"My father was much employed in assisting the noblemen and landed gentry in improving the landscape appearance of their estates, especially when seen from their mansion windows." - James Nasmyth
Alexander Nasmyth is best-known as ‘the founder of the Scottish landscape tradition’, but his earliest training was as a decorative painter. His talent earned him the attention of Allan Ramsay, a leading portrait artist and court painter to George III. Nasmyth spent four years training in Ramsay’s London studio and emerged as a professional portraitist to the nobility.
Nasmyth utilised a palette of blues, pinks, lilac and purple and had a particular acuity for fabric and texture, which emulated that of his former master. His earliest portraits were principally of single sitters, but from 1780 Nasmyth began to paint groups in the manner of Zoffany, with notable sitters including The Duke of Atholl and his Family, and Patrick Miller and His Children.
Commissions waned when word spread about the young artist’s liberal politics, and a two-year period of study in Italy finalised Nasmyth’s move away from portraiture. Upon his return to Edinburgh in 1784 Nasmyth established himself as an accomplished painter of landscapes. Architectural components recurred throughout his compositions. A true polymath, Nasmyth was also a talented engineer and architect and often fulfilled commissions to design and expand the estates of the Scottish nobility.

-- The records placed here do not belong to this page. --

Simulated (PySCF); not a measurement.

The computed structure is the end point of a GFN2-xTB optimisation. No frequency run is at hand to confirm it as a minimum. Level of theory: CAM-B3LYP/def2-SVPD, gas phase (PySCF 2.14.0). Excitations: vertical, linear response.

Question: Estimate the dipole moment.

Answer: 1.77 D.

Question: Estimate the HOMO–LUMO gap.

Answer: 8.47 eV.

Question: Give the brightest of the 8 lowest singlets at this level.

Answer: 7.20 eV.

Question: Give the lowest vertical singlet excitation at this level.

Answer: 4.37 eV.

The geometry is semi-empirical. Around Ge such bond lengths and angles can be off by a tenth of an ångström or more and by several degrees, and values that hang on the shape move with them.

Alexander Nasmyth is recorded as spending much time, and deriving much pleasure from, walking around his native city, often accompanied by his friend Robert Burns. His famous portrait of Burns (National Galleries of Scotland) was painted the previous year and was also executed on a small scale typical of Nasmyth’s early work. A 1788 Edinburgh directory describes his profession as ‘portrait and landscape painter’ but by the end of the decade Henry Raeburn’s near-monopolisation of Edinburgh portraiture compelled Nasmyth to concentrate on landscapes.
The York Place Art School
In the 1790s Nasmyth designed 47 York Place, Edinburgh, for his family. The plan incorporated residential quarters in the top floor apartment and two garret storeys in the roof to accommodate teaching space and a studio. With the opportunity for European travel limited by the Napoleonic Wars, it was an astute time to establish a school of art. Aspiring artists enrolled to witness Nasmyth’s ‘familiar and practical’ lectures accompanied by demonstrations, with the household becoming a thriving hub in Edinburgh’s early nineteenth-century ‘cultural Renaissance’. Notable attendees included David Wilkie, Francis Grant, David Roberts, Clarkson Stansfield, William Allan, Andrew Geddes and the Rev. John Thomson of Duddingston. Nasmyth also taught middle-class women, for whom painting and drawing were important social graces. Tutelage was supported by Nasmyth’s daughters, who sometimes led sketching tours around familiar Edinburgh vistas including Duddingston Loch, Craigmillar Castle, Roslin, or the Forth estuary.
The Nasmyth Children
Of the numerous aspiring artists Nasmyth tutored, it might be said that his most attentive students were his own children. This significant group of pictures by Alexander, Patrick, Anne and Charlotte exemplifies the distinctive style and precocious talent of the Nasmyth family.
‘At all events, we cannot help having a due regard for our forefathers. Our curiosity is stimulated by their immediate or indirect influence upon ourselves.’ - James Nasmyth, James Nasmyth Engineer: An Autobiography, John Murray, London, 1883
Raised in a uniquely artistic and intellectual environment, it is of little surprise that the Nasmyth children understood the principles of drawing and painting. It is remarkable, however, that so many possessed natural artistic talent. Of his eleven children at least eight were gifted artists: his six eldest daughters Jane, Barbara, Margaret, Elizabeth, Anne and Charlotte, and his eldest son Patrick and younger son James. James observed that ‘my father’s object was to render each and every one of his children…independent…accordingly, he sedulously kept up the attention of his daughters to fine art. He set on foot drawing classes…managed by his six daughters, superintended by himself.’
The Nasmyth children benefited from intimate access to their father’s paintings and expansive drawings portfolio, including many early copies of Old Masters made at the Trustees Academy in Edinburgh and Allan Ramsay’s studio. It also contained numerous landscape sketches observed from life, overwhelmingly portraying England and Scotland. Only a few European sketches survive, likely made during Nasmyth’s Italian studies, but charmingly these continental landscapes appear to have been pored over by the Nasmyth children, and can be seen to have inspired passages in their adult paintings. They all went on to paint landscapes almost exclusively, with each adopting a personal interpretation of their father’s style.
Alexander Nasmyth died at his York Place home on 10 April 1840.